I think a lot of it is timing and luck. And a little bit of getting your foot in the door. One of our investors is a $1.8 billion financial institution. That's atypical anywhere, let alone in Iowa. Having them on board allowed us to get into a lot of rooms.
We serve everyone from the landlord taking in one payment to the individual buying a coffee with their cellphone, to billion-dollar corporations. Because we're so atypical and look at mobile payments differently, we got in the room with the Federal Reserve and the U.S. Treasury who allowed us to have a conversation, not only from a corporate standpoint, but from a government monetary distribution standpoint.

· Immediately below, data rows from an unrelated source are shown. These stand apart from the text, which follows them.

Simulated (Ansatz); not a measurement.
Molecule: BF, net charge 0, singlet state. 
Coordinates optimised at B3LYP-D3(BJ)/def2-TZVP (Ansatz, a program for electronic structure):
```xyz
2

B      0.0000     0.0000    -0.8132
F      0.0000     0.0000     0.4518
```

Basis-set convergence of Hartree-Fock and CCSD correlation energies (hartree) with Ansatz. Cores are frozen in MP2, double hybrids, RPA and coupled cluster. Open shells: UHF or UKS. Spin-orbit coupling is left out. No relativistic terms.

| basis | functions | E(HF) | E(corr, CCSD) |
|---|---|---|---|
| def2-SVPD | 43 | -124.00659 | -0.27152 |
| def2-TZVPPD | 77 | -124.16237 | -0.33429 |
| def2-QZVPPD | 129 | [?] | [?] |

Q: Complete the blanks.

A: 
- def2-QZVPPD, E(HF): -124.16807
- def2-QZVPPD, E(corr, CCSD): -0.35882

All banks are connected by one ACH system. Credit card companies utilize that same system to pay off your credit card charges. Banks internally set along that same system to move money in their own banks. This system in its own right is riddled with flaws — tons of fraud issues and waste and delays. If you've ever had a payment take a few days to clear, its because they're waiting on that ACH system.
We want to fix that system between the banks, take out the delays and make it instant. If we can create this ubiquitous cash layer of distribution between consumers and merchants and developers and financial institutions, that actually fixes the problem.
No one has built a payment network in 30 years — since credit cards. Everybody has concentrated on how we build a portal for credit cards, from digital wallets to Square.
We don't believe in credit cards. We believe in authorization and in lower cost transfers. Our generation actually understands that when you buy sh*t, it comes out of your bank account and you have to pay for that.